Spectacle

The true “American Spectacle” rarely exists without an entrance fee or guided tour. Many include well-intentioned, yet overly elaborate historical contextualizations and attractions that are meant to create an all-encompassing experience, but rather, fall short of their marks.

Just 100 meters down the trail from Natural Bridge’s spectacular natural geologic formation, exists the sort of historical recreation we all remember from middle school fieldtrips – a recreation of a 17th Century Monacan Indian village. What I found most fascinating about Natural Bridge and its Native American village was not the bridge itself, but rather, the general level of comprehension that the tourist information and guides expect of the visitor. Throughout the village, it is impossible to step more than three or four feet without coming face-to-face with a standardized 1-square-foot sign, describing some facet of the encampment that would be otherwise be “lost” to the casual observer.
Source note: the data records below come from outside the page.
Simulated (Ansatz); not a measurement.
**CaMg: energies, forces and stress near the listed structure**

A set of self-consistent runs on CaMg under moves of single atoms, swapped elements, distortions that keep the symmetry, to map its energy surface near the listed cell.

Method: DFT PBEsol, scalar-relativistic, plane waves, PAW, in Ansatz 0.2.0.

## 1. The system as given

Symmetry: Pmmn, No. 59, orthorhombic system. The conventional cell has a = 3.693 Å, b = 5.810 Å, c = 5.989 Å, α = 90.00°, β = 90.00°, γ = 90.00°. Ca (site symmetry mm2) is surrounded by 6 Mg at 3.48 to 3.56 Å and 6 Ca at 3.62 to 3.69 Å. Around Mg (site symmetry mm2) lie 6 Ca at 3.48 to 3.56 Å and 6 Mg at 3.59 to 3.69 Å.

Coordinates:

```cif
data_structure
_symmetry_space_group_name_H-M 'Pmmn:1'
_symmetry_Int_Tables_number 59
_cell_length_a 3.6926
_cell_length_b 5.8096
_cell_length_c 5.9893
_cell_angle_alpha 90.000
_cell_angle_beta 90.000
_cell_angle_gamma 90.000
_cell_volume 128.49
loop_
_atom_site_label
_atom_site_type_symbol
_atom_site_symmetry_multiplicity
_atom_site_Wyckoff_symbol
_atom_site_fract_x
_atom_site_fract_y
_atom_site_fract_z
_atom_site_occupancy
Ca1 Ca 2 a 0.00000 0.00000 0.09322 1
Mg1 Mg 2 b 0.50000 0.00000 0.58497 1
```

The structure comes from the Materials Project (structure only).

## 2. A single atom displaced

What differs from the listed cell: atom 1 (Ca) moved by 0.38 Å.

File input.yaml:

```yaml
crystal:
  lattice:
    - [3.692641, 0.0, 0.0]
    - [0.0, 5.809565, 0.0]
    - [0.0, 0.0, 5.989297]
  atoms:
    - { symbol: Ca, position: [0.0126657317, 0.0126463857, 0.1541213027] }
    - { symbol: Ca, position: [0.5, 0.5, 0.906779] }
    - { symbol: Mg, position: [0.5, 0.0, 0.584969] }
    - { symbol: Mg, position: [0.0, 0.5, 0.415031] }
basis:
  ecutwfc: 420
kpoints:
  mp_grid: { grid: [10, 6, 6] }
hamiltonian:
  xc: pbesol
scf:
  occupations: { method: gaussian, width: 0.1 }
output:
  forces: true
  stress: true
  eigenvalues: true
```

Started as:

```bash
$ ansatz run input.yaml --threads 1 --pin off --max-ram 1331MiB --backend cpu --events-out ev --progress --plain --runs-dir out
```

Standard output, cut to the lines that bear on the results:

It is with this amazement in mind – that a circular pile of rocks must be described as a communal trash dump and that a fence is used to keep intruders out – that I approached translating this adventure into the gallery. As an intricate component of the “American Spectacle”, it is my duty as an artist – the anthropological expert for the Spectacle which this show is tasked to examine – to create informational signs for the gallery, describing elements of the exhibition’s landscape and composition which may be foreign to those uninitiated with contemporary artistic culture and practices.